Washington and the European Union have consistently expressed strong opposition to Kagame, once a darling of the West, running again, and had called on him to step aside in 2017 to allow new faces to emerge and democracy to flourish.

"With this decision, President Kagame ignores a historic opportunity to reinforce and solidify the democratic institutions the Rwandan people have for more than 20 years laboured so hard to establish," State Department spokesperson John Kirby said in a statement.

Constitutional amendment

Kagame said on Friday he would run again in line with a constitutional amendment that won overwhelming backing in a referendum.

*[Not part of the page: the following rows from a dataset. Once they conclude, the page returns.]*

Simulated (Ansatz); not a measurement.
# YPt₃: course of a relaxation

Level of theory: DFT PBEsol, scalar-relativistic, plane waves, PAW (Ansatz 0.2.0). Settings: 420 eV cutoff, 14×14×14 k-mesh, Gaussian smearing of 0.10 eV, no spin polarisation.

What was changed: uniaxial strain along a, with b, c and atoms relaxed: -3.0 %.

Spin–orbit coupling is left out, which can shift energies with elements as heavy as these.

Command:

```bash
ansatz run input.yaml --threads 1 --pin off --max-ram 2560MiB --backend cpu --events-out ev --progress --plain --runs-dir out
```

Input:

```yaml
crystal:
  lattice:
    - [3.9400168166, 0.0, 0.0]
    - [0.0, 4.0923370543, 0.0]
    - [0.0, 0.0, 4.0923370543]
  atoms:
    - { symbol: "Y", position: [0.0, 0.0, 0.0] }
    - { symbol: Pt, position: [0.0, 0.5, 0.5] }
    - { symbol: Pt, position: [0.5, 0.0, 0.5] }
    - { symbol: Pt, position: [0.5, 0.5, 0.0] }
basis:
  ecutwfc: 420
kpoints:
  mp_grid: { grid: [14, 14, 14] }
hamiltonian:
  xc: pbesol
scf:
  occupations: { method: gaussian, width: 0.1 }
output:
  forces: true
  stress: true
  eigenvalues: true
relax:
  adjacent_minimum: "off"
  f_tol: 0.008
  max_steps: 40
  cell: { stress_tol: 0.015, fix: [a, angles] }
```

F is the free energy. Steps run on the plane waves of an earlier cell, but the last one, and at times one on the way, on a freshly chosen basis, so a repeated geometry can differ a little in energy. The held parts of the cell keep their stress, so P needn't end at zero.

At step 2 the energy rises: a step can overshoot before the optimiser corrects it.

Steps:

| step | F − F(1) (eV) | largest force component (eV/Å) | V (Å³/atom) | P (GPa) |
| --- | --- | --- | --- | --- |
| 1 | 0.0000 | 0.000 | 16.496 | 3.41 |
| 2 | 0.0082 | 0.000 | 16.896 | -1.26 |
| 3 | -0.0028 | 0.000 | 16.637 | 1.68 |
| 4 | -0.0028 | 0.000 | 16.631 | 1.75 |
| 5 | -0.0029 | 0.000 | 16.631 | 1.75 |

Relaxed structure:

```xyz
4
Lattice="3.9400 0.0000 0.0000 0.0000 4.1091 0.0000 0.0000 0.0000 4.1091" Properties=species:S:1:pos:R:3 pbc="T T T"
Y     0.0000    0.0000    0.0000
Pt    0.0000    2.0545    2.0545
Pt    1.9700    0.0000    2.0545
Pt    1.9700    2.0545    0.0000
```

The December 18 referendum saw voters massively approve constitutional amendments allowing Kagame, 58, to run for an exceptional third seven-year term in 2017.

Thereafter, new rules will come into force enabling him to run for a further two five-year terms through to 2034, cementing his hold on a country he has effectively controlled since his rebel force ended the 1994 genocide, which left 800 000 dead.

Opponents and some international observers say Kagame has effectively stifled democracy in the nation of 10 million.

"The United States believes constitutional transitions of power are essential for strong democracies and that efforts by incumbents to change rules to stay in power weaken democratic institutions," Kirby said in the strongly worded statement.

"We are particularly concerned by changes that favour one individual over the principle of democratic transitions."

Kirby called on Rwanda to respect the right to freedom of expression and to protest -- "the hallmarks of true democracies."

Kagame was elected with some 90% of ballots cast both in 2003 and 2010 and he had said that the outcome of the referendum would determine whether he continued in office.

'Unshakably strong'

"You have asked me to lead the country after 2017. Given the importance you ascribe to this matter, I can only accept," he said in a televised New Year address.

"You clearly expressed your choices for the future of our country. The process allowed us the time to make certain that the proposed changes had merit and wisdom," said Kagame, who described national unity as "unshakably strong".

The referendum followed more than 60% of voters signing a petition calling for the drafting of constitutional changes that would allow Kagame to stand again.

Both houses of parliament are dominated by his Rwandan Patriotic Front (RPF).

His supporters maintain that Kagame, an English speaker from the Tutsi ethnic group targeted in the genocide by Hutu majority extremists, is not an autocratic figure but a beacon of stability who has overseen economic growth.

Several African states have recently lifted or tried to lift constitutional bars to multiple presidential mandates.

Such was the case in neighbouring Burundi, which descended into bloodshed in April when President Pierre Nkurunziza announced his intention to run for a controversial third term in a July election that he went on to win.